The elementary particle, a photon, was teleported from the Gobi Desert in the first successful “quantum teleportation” into space, Technology Review reported.

To achieve this, the research team transferred the quantum state of the photon – the information stored on it – to another photon in a process called quantum entanglement.

They then transmitted one up to the satellite, Griffith University physics professor Geoff Pryde explained.

“Quantum teleportation is sending some information which is stored on a single photon to a place far away, in this case transmitting that information from the ground up to a satellite.”

The researchers measured the two photons, one in orbit and one on the ground, and confirmed entanglement was occurring to ensure the teleportation attempt had succeeded.

The experiment is regularly performed in laboratories, but this was the first time it has been achieved outside of a laboratory. Previously, quantum teleportation had reached a distance of up to 100km.

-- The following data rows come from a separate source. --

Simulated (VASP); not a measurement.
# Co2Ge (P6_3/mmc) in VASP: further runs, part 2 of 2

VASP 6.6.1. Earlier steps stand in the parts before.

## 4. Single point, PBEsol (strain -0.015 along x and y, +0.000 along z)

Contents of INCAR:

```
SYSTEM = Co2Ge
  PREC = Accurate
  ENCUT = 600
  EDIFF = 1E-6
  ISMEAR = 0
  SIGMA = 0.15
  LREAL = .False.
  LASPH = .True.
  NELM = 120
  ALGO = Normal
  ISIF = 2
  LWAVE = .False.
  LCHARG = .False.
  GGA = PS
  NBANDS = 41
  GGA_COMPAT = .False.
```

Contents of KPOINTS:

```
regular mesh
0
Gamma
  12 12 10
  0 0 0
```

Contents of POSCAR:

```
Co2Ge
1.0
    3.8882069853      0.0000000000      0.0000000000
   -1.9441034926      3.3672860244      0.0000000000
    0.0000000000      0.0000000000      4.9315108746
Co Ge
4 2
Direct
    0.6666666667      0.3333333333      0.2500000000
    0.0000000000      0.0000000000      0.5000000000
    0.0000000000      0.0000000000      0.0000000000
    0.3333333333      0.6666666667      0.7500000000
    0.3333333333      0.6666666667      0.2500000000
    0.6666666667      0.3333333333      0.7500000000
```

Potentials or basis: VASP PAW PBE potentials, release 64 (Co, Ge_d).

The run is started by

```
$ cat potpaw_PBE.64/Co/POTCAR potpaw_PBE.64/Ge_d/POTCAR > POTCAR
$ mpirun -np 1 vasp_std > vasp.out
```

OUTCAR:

The team set up in the Gobi Desert, at Ngari in Tibet, at an altitude of over 4000 metres to minimise the distance between the ground and the satellite. They achieved quantum teleportation at a distance of up to 1400km, the team said, depending on where the satellite was in its orbit.

The University of Science and Technology of China researchers said they accomplished “the first quantum teleportation of independent single-photon qubits from a ground observatory to a low Earth orbit satellite — through an up-link channel — with a distance of up to 1400km”.

Dr Pryde told The New Daily it was a “technologically challenging experiment” but wasn’t as “magic” as it sounded.

“It’s really actually not anywhere near as impressive as it might sound,” he said.

“No photon gets magically transferred from one place to another.

“It shows they can do other cool stuff in the future. But this is just a first step.”

The research team said it was an “essential step toward global-scale quantum internet”, Technology Review reported.

Michael J Biercuk, a senior physics lecturer at the University of Sydney, said: “It is not the science fiction image that many are conjuring.

“A quantum state, or information about the quantum system, was ‘teleported’ using protocol that’s been in use for years.

“This is a continuation of excellent research going on in China on the topic of quantum communications.”

The satellite, named Micius, was last year sent by a Long March 2D rocket to a Sun-synchronous orbit, meaning it passes over the same point on Earth at the same time every day.